Kimbell’s latest deal spree
Kimbell Royalty Partners is back in acquisition mode, and this time it’s scooping up mineral and royalty interests in the Permian Basin from Mesa Royalties. The price tag: about $147 million, part cash and part freshly issued OpCo units — basically a corporate version of “here’s some money, here’s some stock, let’s make this work.”
Why investors care
The company says the assets should be immediately accretive to distributable cash flow per unit, which is the kind of phrase royalty investors love to hear. Translation: Kimbell thinks these wells should start adding to the cash pile right away instead of being a fancy expensive paperweight.

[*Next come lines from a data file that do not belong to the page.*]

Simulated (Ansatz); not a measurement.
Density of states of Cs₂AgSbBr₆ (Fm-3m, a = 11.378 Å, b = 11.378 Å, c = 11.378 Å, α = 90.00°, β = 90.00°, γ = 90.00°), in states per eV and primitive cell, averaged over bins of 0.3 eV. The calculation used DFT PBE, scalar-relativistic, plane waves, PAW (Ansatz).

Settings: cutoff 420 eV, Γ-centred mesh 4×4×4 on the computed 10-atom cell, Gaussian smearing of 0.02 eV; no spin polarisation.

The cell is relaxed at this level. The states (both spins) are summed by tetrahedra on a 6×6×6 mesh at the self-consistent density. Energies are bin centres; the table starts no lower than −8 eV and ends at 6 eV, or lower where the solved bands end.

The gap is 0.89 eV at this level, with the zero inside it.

The package is also no tiny side quest:
- roughly 2,300 gross producing wells
- more than 600 undeveloped locations
- an estimated $23.3 million of next-twelve-months cash flow at strip pricing
That’s the sort of asset mix that can keep a royalty business humming if commodity prices cooperate.
The financing mix
Kimbell says the deal will be funded with about 70% newly issued OpCo units and 30% cash. So yes, existing holders are getting a little dilution sauce with their deal, but the company is betting the cash flow math more than makes up for it.
Big picture: if you own KRP, this is the classic royalty-company playbook — buy cash-generating barrels, stitch them into the portfolio, and hope the Permian keeps behaving like the oil patch’s favorite money printer.